Thursday, May 20, 2021

Articles on SEP/FRAND Issues in Spring 2021 Issue of Antitrust Magazine

I mentioned a few weeks ago the publication of a roundtable discussion titled "The Legacy of the Microsoft case", which I co-moderated, in the spring 2021 issue of the American Bar Association's Antitrust magazine. Two other articles published in that issue which may be of interest to readers to this blog are the following:

1. First, Jorge Contreras has a paper titled Rationalizing U.S. Standardization Policy: A Proposal for Institutional ReformHere is a link to the paper on ssrn, and here is the abstract:

In the United States, national policy regarding standardization, and especially patents covering standardized products (standards-essential patents, or SEPs) is in a state of disarray. No single U.S. federal agency has authority over national policy toward standardization, nor does a coherent national standardization policy exist. Rather, policies are created ad hoc by a range of authorities, often in response to industry lobbying and in areas outside the agencies’ core competencies. The result has been a piecemeal array of conflicting and flip-flopping policies that confound private industry, harm consumers, and diminish the role of the United States as a model for the rest of the world. Rationalizing and centralizing this patchwork of policy authority would significantly improve consistency, predictability, and stability in this area of national importance.

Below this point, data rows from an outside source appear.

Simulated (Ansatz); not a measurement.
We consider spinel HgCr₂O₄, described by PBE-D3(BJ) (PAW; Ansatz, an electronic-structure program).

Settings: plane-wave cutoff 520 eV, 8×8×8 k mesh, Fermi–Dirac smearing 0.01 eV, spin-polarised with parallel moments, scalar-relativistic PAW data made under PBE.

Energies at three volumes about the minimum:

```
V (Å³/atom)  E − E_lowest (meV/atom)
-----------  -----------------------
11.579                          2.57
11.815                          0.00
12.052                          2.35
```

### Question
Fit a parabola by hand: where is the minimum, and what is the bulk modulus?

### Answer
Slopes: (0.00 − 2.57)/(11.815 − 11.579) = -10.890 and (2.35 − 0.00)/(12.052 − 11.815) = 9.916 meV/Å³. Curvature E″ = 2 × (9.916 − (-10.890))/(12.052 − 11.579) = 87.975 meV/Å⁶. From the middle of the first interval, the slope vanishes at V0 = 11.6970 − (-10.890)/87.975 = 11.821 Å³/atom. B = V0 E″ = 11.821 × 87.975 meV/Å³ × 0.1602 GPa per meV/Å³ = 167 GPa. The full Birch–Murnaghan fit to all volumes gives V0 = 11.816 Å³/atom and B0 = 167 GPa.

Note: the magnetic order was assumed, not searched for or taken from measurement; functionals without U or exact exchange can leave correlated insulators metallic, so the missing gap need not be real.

2.  Second, Fei Deng, Shan Jiao, and Guanbin Xie have an article titled The Current State of SEP Litigation in China. Here is a link to the article on Charles River Associates' website, with the following abstract:

China has become a major jurisdiction for resolving global standard essential patent (SEP) disputes, with its courts now open to global rate-setting, anti-suit injunctions (ASU), and anti-anti suit injunctions (AASI).

In this article published in the Spring 2021 issue of Antitrust, Fei Deng and coauthors Shan Jiao and Guanbin Xie provide observations that may help companies faced with SEP litigation in China familiarize themselves with the lay of the land.